Question

using integration find the area enclosed by the curve y= x-x^2 and positive x-axis from x=0 ​

Answer 1

Given:

A curve y= x-x²

To Find:

Area enclose by given curve and x-axis from x=0

Solution:

First of all, we have to find the intersection of given curve and x-axis

We know that, at x-axis, y=0

So, on putting y=0 in the equation of curve, we will get the the two points where curve meet the x-axis

$\longrightarrow\rm{0= x-x^{2}}$

$\longrightarrow\rm{x-x^{2}=0}$

$\longrightarrow\rm{x^{2}-x=0}$

$\longrightarrow\rm{x(x-1)=0}$

$\longrightarrow\rm{x=0,1}$

So, given curve intersect x-axis at x=0 and x=1

Therefore, we have find the area enclosed by the curve y= x-x² and positive x-axis from x=0 to x=1

$\rule{190}{1}$

Now, on applying integration, we get

$\longrightarrow\rm{\displaystyle\int\limits^1_0 {y}\,dx}$

$\longrightarrow\rm{\displaystyle\int\limits^1_0 {(x-x^{2})}\,dx}$

$\longrightarrow\rm{\Bigg[\dfrac{x^{2}}{2}-\dfrac{x^{3}}{3}\Bigg]^1_0}$

$\longrightarrow\rm{\Bigg(\dfrac{(1)^{2}}{2}-\dfrac{(1)^{3}}{3}\Bigg)-\Bigg(\dfrac{(0)^{2}}{2}-\dfrac{(0)^{3}}{3}\Bigg)}$

$\longrightarrow\rm{\Bigg(\dfrac{1}{2}-\dfrac{1}{3}\Bigg)-\Bigg(\dfrac{0}{2}-\dfrac{0}{3}\Bigg)}$

$\longrightarrow\rm{\Bigg(\dfrac{3-2}{6}\Bigg)-0}$

$\longrightarrow\rm{\dfrac{1}{6}\:sq\:units}$

Hence, the required area is 1/6 sq. units

Answer 2

AnsWer :

1/6 sq units.

To Find :

Area of enclosed by the curve y = x - x².

Solution :

We have,

• Enclosed curve y = x - x².
• With positive x - axis from x = 0.

A/Q,

• When, given curve pass through x - axis, it means should be y = 0.

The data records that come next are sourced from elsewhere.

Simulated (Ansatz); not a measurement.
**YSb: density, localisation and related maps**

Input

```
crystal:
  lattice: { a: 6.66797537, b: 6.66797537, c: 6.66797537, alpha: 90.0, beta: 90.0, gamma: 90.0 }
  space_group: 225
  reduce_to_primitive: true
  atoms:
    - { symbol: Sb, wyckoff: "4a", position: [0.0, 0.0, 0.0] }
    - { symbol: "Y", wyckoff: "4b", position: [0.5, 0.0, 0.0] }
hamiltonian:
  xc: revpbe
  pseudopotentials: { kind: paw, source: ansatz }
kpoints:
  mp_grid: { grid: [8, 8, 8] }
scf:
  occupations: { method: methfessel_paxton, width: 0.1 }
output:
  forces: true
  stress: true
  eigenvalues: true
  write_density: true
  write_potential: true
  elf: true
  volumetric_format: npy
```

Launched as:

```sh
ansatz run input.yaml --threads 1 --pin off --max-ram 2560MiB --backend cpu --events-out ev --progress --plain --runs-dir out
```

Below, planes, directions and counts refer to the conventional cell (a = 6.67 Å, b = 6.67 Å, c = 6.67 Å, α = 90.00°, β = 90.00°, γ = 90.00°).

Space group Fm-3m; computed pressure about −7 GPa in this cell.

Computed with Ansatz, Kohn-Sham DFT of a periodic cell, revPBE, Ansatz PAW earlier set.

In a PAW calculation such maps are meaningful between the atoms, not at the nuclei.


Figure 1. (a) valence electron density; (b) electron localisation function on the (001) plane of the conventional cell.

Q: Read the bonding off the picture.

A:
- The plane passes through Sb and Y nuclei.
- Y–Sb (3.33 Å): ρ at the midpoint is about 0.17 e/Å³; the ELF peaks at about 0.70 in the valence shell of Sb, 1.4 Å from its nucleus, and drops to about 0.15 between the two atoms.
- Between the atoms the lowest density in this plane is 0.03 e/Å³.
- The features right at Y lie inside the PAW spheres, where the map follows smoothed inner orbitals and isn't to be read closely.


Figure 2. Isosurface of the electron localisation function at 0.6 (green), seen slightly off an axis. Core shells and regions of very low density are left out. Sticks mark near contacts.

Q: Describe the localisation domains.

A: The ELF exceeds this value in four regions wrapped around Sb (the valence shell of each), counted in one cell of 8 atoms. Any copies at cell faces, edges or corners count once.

$\tt : \implies y = x - {x}^{2} .$

$\tt : \implies 0 = x - {x}^{2} .$

$\tt : \implies 0= x(1 - x) .$

$\tt : \implies x = 0 \: \: \red{or} \: \: x = 1.$

Now, We have Value of x.

★ Let use Integration to find Enclosed area ( W.r.t.x )

$\tt : \implies \int\limits_{0}^{1}y \: dx .$

$\tt : \implies \int\limits_{0}^{1}(x - {x}^{2} ) \: dx .$

$\tt : \implies \int\limits_{0}^{1}x \: dx - \int\limits_{0}^{1} {x}^{2} \: dx .$

$\tt : \implies \Bigg( \dfrac{ {x}^{2} }{2} \Bigg) _{0}^{1} - \Bigg(\dfrac{ {x}^{3} }{3} \Bigg)_{0}^{1} .$

$\tt : \implies \Bigg(\dfrac{ {(1)}^{2} }{2} - \dfrac{ {(0)}^{2} }{2} \Bigg) - \Bigg( \dfrac{ {(1)}^{3} }{3 } - \dfrac{ {(0)}^{3} }{3} \Bigg)$

$\tt : \implies \Bigg[ \dfrac{1}{2} - \dfrac{1}{3} \Bigg]$

$\tt : \implies \Bigg[ \dfrac{3 - 2}{6} \Bigg]$

$\tt : \implies \dfrac{1}{6} \: sq \: units.$

Therefore, the required enclosed area is 1/6 sq units.